Then Salesforce popularized SaaS, software as a service. Salesforce, a CRM application, enabled customers to customize the application on their own through the web interface. Indeed, Salesforce has gone so far in enabling customization that it now justifiably positions its services as PaaS, platform as a service.

While simplifying, I’d say there a few essential characteristics that make Salesforce a platform as well as a CRM application:

  • The ability to create new entities to represent business concepts (such as customers and accounts), attributes for describing these entities, relationships between these entities, and web forms to represent these entities.
  • A flexible, robust security model.
  • Functionality for users to create reports and dashboards.
  • A web service interface with methods for CRUD (create, read, updated, and delete records) and search.
  • A capability for business logic extensions, hooks in the application where it makes calls out to external code that can perform custom business logic.
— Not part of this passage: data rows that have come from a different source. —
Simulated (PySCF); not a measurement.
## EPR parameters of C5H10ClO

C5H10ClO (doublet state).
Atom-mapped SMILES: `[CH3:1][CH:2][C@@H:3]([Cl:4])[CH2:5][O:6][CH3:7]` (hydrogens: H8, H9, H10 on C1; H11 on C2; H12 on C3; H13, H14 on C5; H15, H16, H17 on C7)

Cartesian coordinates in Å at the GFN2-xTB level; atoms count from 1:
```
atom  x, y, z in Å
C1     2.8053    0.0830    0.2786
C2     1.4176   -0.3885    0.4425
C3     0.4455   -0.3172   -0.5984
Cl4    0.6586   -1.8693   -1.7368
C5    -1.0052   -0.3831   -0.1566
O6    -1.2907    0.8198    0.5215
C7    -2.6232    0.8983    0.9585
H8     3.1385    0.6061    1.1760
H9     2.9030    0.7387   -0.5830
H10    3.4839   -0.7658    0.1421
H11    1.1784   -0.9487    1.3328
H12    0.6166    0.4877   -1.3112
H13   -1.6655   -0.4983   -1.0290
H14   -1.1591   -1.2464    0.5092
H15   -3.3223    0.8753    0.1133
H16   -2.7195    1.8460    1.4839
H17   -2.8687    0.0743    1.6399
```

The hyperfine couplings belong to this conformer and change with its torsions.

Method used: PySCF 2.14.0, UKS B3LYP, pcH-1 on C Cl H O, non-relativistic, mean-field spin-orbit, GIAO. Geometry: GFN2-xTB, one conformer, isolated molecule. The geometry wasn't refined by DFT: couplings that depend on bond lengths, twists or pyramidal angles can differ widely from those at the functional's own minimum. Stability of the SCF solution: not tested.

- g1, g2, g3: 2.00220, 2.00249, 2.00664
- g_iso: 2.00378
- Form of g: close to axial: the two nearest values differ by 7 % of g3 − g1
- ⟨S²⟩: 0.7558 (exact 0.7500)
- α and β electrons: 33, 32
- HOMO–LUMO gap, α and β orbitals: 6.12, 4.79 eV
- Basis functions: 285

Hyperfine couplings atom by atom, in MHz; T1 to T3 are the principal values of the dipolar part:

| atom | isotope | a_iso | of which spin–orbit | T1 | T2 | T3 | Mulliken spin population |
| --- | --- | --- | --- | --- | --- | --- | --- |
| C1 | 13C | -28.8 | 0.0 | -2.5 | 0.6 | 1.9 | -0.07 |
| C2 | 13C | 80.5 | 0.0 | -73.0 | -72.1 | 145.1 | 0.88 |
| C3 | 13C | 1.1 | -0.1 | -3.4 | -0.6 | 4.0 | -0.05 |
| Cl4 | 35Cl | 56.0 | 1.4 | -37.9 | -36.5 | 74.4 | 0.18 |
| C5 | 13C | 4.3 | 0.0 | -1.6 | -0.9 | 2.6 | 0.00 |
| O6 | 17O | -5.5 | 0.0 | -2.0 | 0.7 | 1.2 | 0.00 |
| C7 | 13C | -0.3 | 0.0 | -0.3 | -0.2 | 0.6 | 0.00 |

So we have transitioned from the age of ASP to the age of SaaS; the flexible have won out over the inflexible. But customers should remain wary. Obviously, SaaS vendors vary in the degree of customizations that they can accommodate. And enterprises need to be able to customize extensively. Enterprises must be able to integrate new systems in the cloud with legacy systems in the enterprise. Even if the need for customization is not immediately apparent to those selecting a vendor, the need will become apparent as users encounter the application and demand changes.

I’d go as far as to say that enterprise customers should not choose a SaaS vendor unless its application has been built upon a platform that is also available to the customer as a service. Without an underlying PaaS, enterprises will find SaaS too restrictive. Indeed, a vendor offering SaaS without PaaS may not differ all that much from those long gone ASP vendors.

Anybody have relevant experience with SaaS to share?